15 July 2008

Mixed Result For Al-Marri In En Banc Review Ruling

There have been just two people detained as enemy combatants in the United States.

One, Jose Padilla, a U.S. citizen, was criminally prosecuted for conspiracy and his enemy combatant status was vacated before his case was fully litigated, leaving in place a bad precedent in a moot case. Padilla was ultimately convicted and sentenced to a long prison term. His case is now being appealled in the civilian courts.

The other, al-Marri, is a non-citizen legally in the country, was criminally prosecuted, after which he was removed from the criminal justice system upon being declared an enemy combatant.

The controlling 5-4 per curiam ruling in his case states:

PER CURIAM:

Ali Saleh Kahlah al-Marri filed a petition for a writ of habeas corpus challenging his military detention as an enemy combatant. After the district court denied all relief, al-Marri noted this appeal. A divided panel of this court reversed the judgment of the district court and ordered that al-Marri’s military detention cease. See Al-Marri v. Wright, 487 F.3d 160 (4th Cir. 2007).

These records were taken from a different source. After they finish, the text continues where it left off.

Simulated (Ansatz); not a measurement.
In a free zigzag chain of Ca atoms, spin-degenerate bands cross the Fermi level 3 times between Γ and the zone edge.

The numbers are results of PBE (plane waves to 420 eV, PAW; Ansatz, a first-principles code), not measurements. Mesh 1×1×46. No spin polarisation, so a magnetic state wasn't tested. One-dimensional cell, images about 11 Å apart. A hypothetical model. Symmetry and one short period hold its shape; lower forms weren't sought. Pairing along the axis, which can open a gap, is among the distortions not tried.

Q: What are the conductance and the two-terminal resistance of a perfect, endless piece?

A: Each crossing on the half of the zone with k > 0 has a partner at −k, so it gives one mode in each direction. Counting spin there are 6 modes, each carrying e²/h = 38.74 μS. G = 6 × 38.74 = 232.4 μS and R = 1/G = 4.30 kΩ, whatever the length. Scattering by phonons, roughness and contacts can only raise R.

Subsequently, this court vacated that judgment and considered the case en banc. The parties present two principal issues for our consideration: (1) assuming the Government’s allegations about al-Marri are true, whether Congress has empowered the President to detain al-Marri as an enemy combatant; and (2) assuming Congress has
empowered the President to detain al-Marri as an enemy combatant provided the Government’s allegations against him are true, whether al-Marri has been afforded sufficient process to challenge his designation as an enemy combatant.*

Having considered the briefs and arguments of the parties, the en banc court now holds: (1) by a 5 to 4 vote (Chief Judge Williams and Judges Wilkinson, Niemeyer, Traxler, and Duncan voting in the affirmative; Judges Michael, Motz, King, and Gregory voting in the negative), that, if the Government’s allegations about al-Marri are true, Congress has empowered the President to detain him as an enemy combatant; and (2) by a 5 to 4 vote (Judges Michael, Motz, Traxler, King, and Gregory voting in the affirmative; Chief Judge Williams and Judges Wilkinson, Niemeyer, and Duncan voting in the negative), that, assuming Congress has empowered the President to detain al-Marri as an enemy combatant provided the Government’s allegations against him are true, al-Marri has not been afforded sufficient process
to challenge his designation as an enemy combatant.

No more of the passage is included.